How do you cultivate fruitful frustration in relationships and keep yourself effortful on behalf of love?

Anyone who’s been in a relationship for more than 10 minutes knows that you don’t have to work particularly hard to find frustration there, though using it for the sake of growth and intimacy is another matter. For starters, you might practice deliberately frustrating yourself—challenging your own assumptions and complacencies, confronting the things you take for granted, questioning your belief that there’s nothing new under the sun, and nothing left to learn about your partner.

Or try a silent treatment. Take 24 hours of silence together, temporarily diverting the stream of chatter between you and providing a bit of emotional breathing room. Don’t communicate with words or even written messages, except in emergencies.

Perel suggests creating new email addresses reserved exclusively for erotic exchanges and cyber seductions—with no discussion of the “issues” in your relationship or any of the mundane matters of life. Only teasings and temptations, enticements, and innuendoes.

And here’s a charming and disarming exercise brought to you by Gina Ogden, author of The Return of Desire: Make mad passionate love to your partner for at least a half-hour, but never go above the ankles.

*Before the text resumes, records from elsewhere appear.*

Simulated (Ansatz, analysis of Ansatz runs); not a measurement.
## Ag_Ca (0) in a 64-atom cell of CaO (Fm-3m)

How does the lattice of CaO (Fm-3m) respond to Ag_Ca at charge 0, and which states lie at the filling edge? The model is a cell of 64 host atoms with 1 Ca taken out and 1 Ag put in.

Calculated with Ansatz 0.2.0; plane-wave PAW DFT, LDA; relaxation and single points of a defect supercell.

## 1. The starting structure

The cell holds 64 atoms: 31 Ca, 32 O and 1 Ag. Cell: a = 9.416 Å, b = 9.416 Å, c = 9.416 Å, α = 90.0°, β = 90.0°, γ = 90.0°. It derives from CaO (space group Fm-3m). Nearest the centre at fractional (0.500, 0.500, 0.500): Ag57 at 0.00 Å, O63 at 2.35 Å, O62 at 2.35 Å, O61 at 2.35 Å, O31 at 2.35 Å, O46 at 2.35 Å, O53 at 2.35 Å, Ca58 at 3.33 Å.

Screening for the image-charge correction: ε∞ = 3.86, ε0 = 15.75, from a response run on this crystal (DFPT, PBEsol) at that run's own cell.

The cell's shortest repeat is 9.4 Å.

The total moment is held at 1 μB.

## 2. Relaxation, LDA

One form of frustration that Perel considers “the seed of wanting” is uncertainty, which can have a stimulating effect in the right doses. Try a weekly date-night during which you swap roles as the initiator of novelty, arranging something you've never done before, somewhere you’ve never been, even including some unexpected guest—and don't tell your partner until the moment-of.

If we were not just smart but wise, we’d more than merely “mind the gap,” as they say in the London tubes. We’d “heart the gap.” We’d teach ourselves to love the gap, not just tolerate it. To love and appreciate the time apart.

Love the thoughts your partner has that aren't about you and the dreams they have that are independent of yours. Love the others who love them and in whose hearts they have a place that doesn’t include you. Love the privacy they cherish, the parts you don’t understand and may never understand.

As for how you learn to “heart the gap,” to love what frightens you, the most expedient approach may be what’s called graduated exposure, often used to overcome phobias and anxiety disorders. You combine gradual and increasing exposure to the feared thing with relaxation exercises and self-soothing, and eventually, you find yourself able to sit in the same room with snakes or spiders or scenarios of the gap and not hyperventilate.

Life and literature are rife with stories about the connection between separation and desire, what some people call frustration attraction. “There are three characters in any story of eros,” says poet Anne Carson. “Lover, beloved, and that which comes between them.” It’s what keeps us turning the pages.

Some of the world’s classic love stories—Tarzan and Jane, Romeo and Juliet, Lancelot and Guinevere, Tristan and Isolde, Scarlett and Rhett—are built on the idea that what powers love is hurdles. And the strength of love is commensurate with how mightily our heroes and heroines struggle against the impediments fate throws in their path.

It may even be fair to say that what mostly comes between lovers and beloveds is one very particular impediment: clinging. Not desire, which is just life-force, but the clinging to our objects of desire, which constricts life-force. In the Afghani tongue, the verb “to cling” is synonymous with the verb “to die.”

But if we're willing to become students of this space-between, then desire can become enlightening instead of just frustrating, and life can become full of teachable moments. Besides, desire and passion don’t ultimately want to be quenched and go out, to settle for the mere possession or mere contentment. They want to be lit and re-lit. They want yearning, not satisfaction. They want to occupy the space between our reach and our grasp.